Devon Energy (NYSE:DVN) released its first quarter results and issued a big investor presentation over the past week, outlining the current developments and its future strategic developments which it makes to create long term shareholder value.
First Quarter Headlines
Devon Energy announced first quarter revenues of $3.72 billion, up nearly 89% compared to last year. The company reported GAAP earnings of $324 million, or $0.79 per share which compares to a big $1.34 billion loss last year.
Last year's results were severely impacted by a $1.91 billion pre-tax impairment charge, but underlying profits have been very strong this quarter. Adjusted earnings came in at $547 million, more than doubling compared to the year before.
First quarter oil-equivalent production came in at 691,000 barrels. The core assets produced 563,000 barrels which is up by 7% compared to last year, with the vast majority of non-core assets producing natural gas. As such, divestitures of these assets will have only a modest impact on reported revenues and earnings.
After earlier releasing its first quarter results, Devon Energy gave an investor presentation as well over the past week outlining its current performance, strategy and future outlook.
Devon stresses the 2.6 billion in barrels of oil-equivalent in reserves located in core holdings like the Anadarko Basin, the Permian Basin, Eagle Ford as well as the Barnett Shale. Emerging plays are the oil fields in the Rockies and the Mississippian-Woodford.
Oil and NGL already make up more than half of total production which rose sharply. First quarter US oil production of 97,500 barrels per day was up 56% on the year despite only one month contribution from the acquired Eagle Ford assets. This production was accompanied by a 54% growth in operating margins to little over $32 per barrel.

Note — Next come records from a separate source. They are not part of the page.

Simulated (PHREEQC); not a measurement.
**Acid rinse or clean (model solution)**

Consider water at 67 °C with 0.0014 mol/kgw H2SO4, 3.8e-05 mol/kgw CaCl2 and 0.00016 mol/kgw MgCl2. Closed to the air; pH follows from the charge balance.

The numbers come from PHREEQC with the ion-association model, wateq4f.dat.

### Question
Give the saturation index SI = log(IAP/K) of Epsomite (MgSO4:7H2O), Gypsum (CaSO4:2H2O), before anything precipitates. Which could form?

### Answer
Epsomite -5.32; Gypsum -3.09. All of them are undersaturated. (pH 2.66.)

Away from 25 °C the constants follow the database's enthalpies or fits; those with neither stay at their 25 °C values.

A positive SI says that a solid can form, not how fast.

The acquired Eagle Ford operations produced 49,000 BOE in March, with production expected to more than double to over 100,000 BOE by 2015. Earlier this year, Devon completed the $6 billion acquisition, thereby acquiring 82,000 net acres from GeoSouthern Energy.
Total 2014 US oil production is seen between 124 and 136,000 barrels this year, while total production is seen between 198 and 216,000 barrels. This is expected to grow by at least another 20% in 2015.
Divesting Non-Core Assets
Devon sold its Canadian conventional business for $3.125 billion Canadian dollar earlier, resulting in net proceeds of $2.7 billion. The deal valued the assets at 7 times EBITDA. The assets which largely produce natural gas were sold to Canadian Natural Resources.
Other non-core assets which are currently for sale are the Rockies, the Gulf Coast and the mid-Continent assets.
Investing In The Future
For 2014 Devon will invest between $5.0 and $5.4 billion, notably in the Permian Basin, The Eagle Ford and Heavy Oil. These investments are made to accelerate the development in high-margin projects, while at the same time Devon remains committed to contain and reduce debt while repurchasing shares and increasing its dividend.
At the first quarter earnings presentation Devon reported a balance sheet holding $2.1 billion in cash and $15.4 billion in debt. Following the Canadian divestment its net debt position will have shrunk to $9 billion.
At the same time, Devon managed to reduce its outstanding share base over the past years, while paying out a moderate dividend of $0.24 per share on a quarterly basis, providing investors with a 1.4% dividend yield.
At this pace annual revenues of more than $15 billion should be attainable while adjusted earnings could come in anywhere between $2 and $2.5 billion in my opinion.
At $71 per share, Devon Energy is valued at close to $29 billion. This would value equity in the firm at around 2 times annual revenues and 13 times adjusted earnings.
Takeaway For Investors
Devon is making similar strategic moves like all of its competitors. It is selling non-core assets, foreign assets and is shifting production from natural gas to higher yielding oil properties.
The company made recent transformational moves as well selling its Canadian properties in order to acquire the Eagle Ford assets. These are expected to report significant growth going ahead.
These moves allow for future production growth in politically stable areas in very lucrative production areas. While the debt position is a bit on the high side, the leverage is not a big issue thanks to production hedges and strong operational cash flows. On top of this, sales of other non-core assets could allow for a further reduction in leverage.
I still like the stock a lot, but shares have already risen some 15% year to date, making me a buyer on dips.
Disclosure: I have no positions in any stocks mentioned, and no plans to initiate any positions within the next 72 hours. I wrote this article myself, and it expresses my own opinions. I am not receiving compensation for it (other than from Seeking Alpha). I have no business relationship with any company whose stock is mentioned in this article.